The White House had already signaled support for the controversial idea, which would hand over the nation’s air navigation system to a nonprofit or nongovernmental agency.

But Trump signed formal legislative principles outlining the spin-off plan this week, putting some muscle behind the effort, which has previously failed to gain traction on Capitol Hill.

{mosads}Trump unveiled the proposal in the White House’s East Room alongside a number of airline executives, Vice President Pence, Transportation Secretary Elaine Chao and House Transportation and Infrastructure Committee Chairman Bill Shuster (R-Pa.) — a chief congressional supporter of the plan.

“For too many years our country has tolerated delays at the airport, long wait times on the tarmac, and a slowing of commerce and travel that costs billion and billions of dollars,” Trump said.

“Today we’re proposing to take American air travel into the future, finally. We will launch this air travel revolution by modernizing the outdated system of air traffic control. It’s about time.”

Trump’s proposal would transfer the Federal Aviation Administration’s (FAA) air traffic control operations to an independent outside agency over three years “at no charge,” removing 30,000 FAA employees from the federal payroll. The FAA would still maintain safety oversight, however.

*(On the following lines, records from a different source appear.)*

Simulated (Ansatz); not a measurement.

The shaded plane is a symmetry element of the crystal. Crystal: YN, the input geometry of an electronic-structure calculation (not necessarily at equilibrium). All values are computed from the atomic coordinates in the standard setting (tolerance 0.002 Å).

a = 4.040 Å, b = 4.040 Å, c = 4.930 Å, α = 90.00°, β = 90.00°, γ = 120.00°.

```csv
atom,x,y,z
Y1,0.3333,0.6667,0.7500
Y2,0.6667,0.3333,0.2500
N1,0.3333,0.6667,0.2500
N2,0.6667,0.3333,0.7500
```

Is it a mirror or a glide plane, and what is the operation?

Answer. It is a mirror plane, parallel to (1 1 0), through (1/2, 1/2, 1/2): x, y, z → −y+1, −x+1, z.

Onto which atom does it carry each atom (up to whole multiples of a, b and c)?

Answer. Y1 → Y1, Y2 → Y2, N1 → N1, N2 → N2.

The administration billed the proposal as a way to speed up long-stalled modernization efforts at the FAA, which still uses paper strips to track flights instead of a precision-based GPS system. It also would remove operations from the political uncertainty of the annual appropriations process in Congress, officials said.

Trump called the current technology system “horrible” and “antiquated,” and blasted the Obama administration for its slow progress on the Next Generation Air Transportation System.

“The previous administration spent over $7 billion to upgrade the system and totally failed,” he said. “Honestly, they didn’t know what they hell they were doing.”

The proposal comes as the White House launches a string of high-profile events this week aimed at ramping up support for Trump’s infrastructure initiative.

Officials told reporters they decided to kick the campaign off with air traffic control reform because Shuster already had a comprehensive package put together, saying it seemed like “naturally low-hanging fruit.”

The spin-off model fits in with the major theme underlying Trump’s broad infrastructure initiative: that the federal government doesn’t have all the necessary resources to maintain the country’s vast infrastructure and should seek more help from the private sector.

Although the White House plans to move air traffic control reform separately from a $1 trillion infrastructure package, officials said it’s up to Congress how to tackle both initiatives.

The plan would maintain safety, improve route efficiency and reduce delays, because a corporation would deliver cheaper and faster results than the government, White House officials said.

Many other developed nations around the world have set up a similar outside agency, which would raise money through user fees instead of taxes, have the authority to borrow funds and access capital, and be governed by a board of directors appointed by users of the system.

The corporation’s board would consist of 13 members: Two would represent the airlines, two would represent unions, one would represent general aviation, one would represent airports and two would represent the government as a whole. Then those members, along with the board’s CEO, would select four independent members.

The board makeup represents a major difference from a similar spin-off proposal backed by Shuster, which stalled in the House last year.

The change is designed to win more support from rural communities and general aviation users who were concerned Shuster’s plan would give commercials airlines outsized control over the national airspace.

The administration vowed that rural communities and general aviation users would have their voices represented in the new model, but Trump’s principles did not indicate whether they would be exempt from the new entity’s user fees.

The principles also emphasize that the new entity “should honor existing labor agreements,” with current FAA employees allowed to keep their federal retirement and healthcare benefits — an issue that is crucial to winning the support of the National Air Traffic Controllers Association.

White House officials told reporters that Trump’s leadership on the issue “unifies the nature of the politics” in Congress and could help erode opposition to the plan on Capitol Hill.

But the idea is still likely to face fierce opposition from Democrats, GOP tax-writers and appropriators, who worry about handing over the power to collect fees to a nongovernmental agency.

They are also concerned about giving away the country’s navigation system to a corporation for free and removing operations from congressional oversight, leaving lawmakers little way to hold the new entity accountable.

“Our nation’s airspace is the safest in the world, in no small part because of the exemplary work of our Air Traffic Controllers and aviation safety professionals at the FAA,” said House Minority Leader Nancy Pelosi (D-Calif.) in a statement.

“Trump’s ideas for privatizing Air Traffic Control — which recycle a tired Republican plan that both sides of the aisle have rejected — would hand control of one of our nation’s most important public assets to special interests and the big airlines. Selling off our Air Traffic Control system threatens passenger safety, undermines the FAA’s ongoing modernization, jeopardizes access to rural airports and adds to the deficit.”